Grilled Scallops, Venetian Style

Eat Well in Venice

grilled scallops
Grilled scallops

Funny how things work out sometimes. You seek out the “best” restaurants, meaning the most celebrated, then stumble across a little place near Ca’ Foscari University with outside tables set in a little piazza bounded by houses whose walls are festooned with all manner of graffiti. You order the “grilled mollusks” and get what’s in the picture: Scallops in their shell seared on one side, then drizzled with olive oil and lemon and set back on the grill to cook through.

To say they were yummy is both infantile and an understatement. This is the stuff they make bread for, to sop up the liquid inside the shell I mean.

The restaurant is Do Farai in the Dorsoduoro:

Dorsoduro, 3278
30123 Venezia
Tel. +39 041 2770369

scallops picture
Scallops in the Rialto Market, Venice, Italy

Scallops at the fish market aren’t that expensive. Here’s a picture of a pile of them offered for less then 10 euro a kilo. Since scallop shells don’t weigh much, I figure this is a bargain.

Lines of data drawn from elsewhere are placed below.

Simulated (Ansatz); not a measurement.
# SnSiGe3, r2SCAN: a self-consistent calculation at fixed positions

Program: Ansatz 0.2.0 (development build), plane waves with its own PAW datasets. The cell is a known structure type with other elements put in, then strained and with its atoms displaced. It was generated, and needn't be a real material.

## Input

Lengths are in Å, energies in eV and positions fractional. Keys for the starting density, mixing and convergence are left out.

Regardless of price, there’s no doubt even those without a guidebook can eat well in Venice. Another of our favorites happened to be right below the Venice Gothic Apartment we rented recently, a place called the Osteria ai 40 Ladroni, (Osteria of the 40 Big Thieves). I “discovered” it years ago on one of our meanderings. We were lost, of course, but kept ending up in the same place. Fate. You don’t get that with guides.

seafood sampler
40 Ladroni Seafood Sampler

The 40 Ladroni is a small place, but there’s a huge “garden” out back that used to be bocce courts. Stick with the fresh seafood and you’ll be fine—it’s not an expensive place. The picture to the right shows the seafood antipasti. That’s one order. Don’t take my word for the quality put out by this restaurant though:

To reach the second authentic restaurant, the Osteria ai 40 Ladroni, on a quiet canal of the Cannaregio, you first cross the Campo del Ghetto. That would be the original Ghetto, or slag-heap, considered the least desirable spot to live in Venice, all bright and shiny these days with a Jewish museum. Keep going. The spot you’re headed for, on the Fondamenta della Sensa, is sought-after by locals because it’s well outside the San Marco-Rialto-Academmia tourist triangle and serves dazzlingly fresh seafood. ~ Venice Seafood: Beyond the Canals

That’s a pretty good recommendation, but it gets better:

Pay no heed to the tourist comments on TripAdvisor and similar sites. They’ll never be happy unless it’s cheap and deep-fried; the worthwhile comments are in Italian (“A chi piace il pesce e la cucina casalinga questo è un posto assolutamente da provare, noi non vediamo l’ora di ritornare!” which translates to, “If you like home cooking this is a spot you must try; we can’t wait to return.”)

This brings up something I never understand. We escape to places which have a reverential attitude towards food, but listen only to the recommendations of our countrymen who constantly search for food they’d eat at an American chain; chickeny-cheesy stuff, deep fried in sewing machine oil. Blech.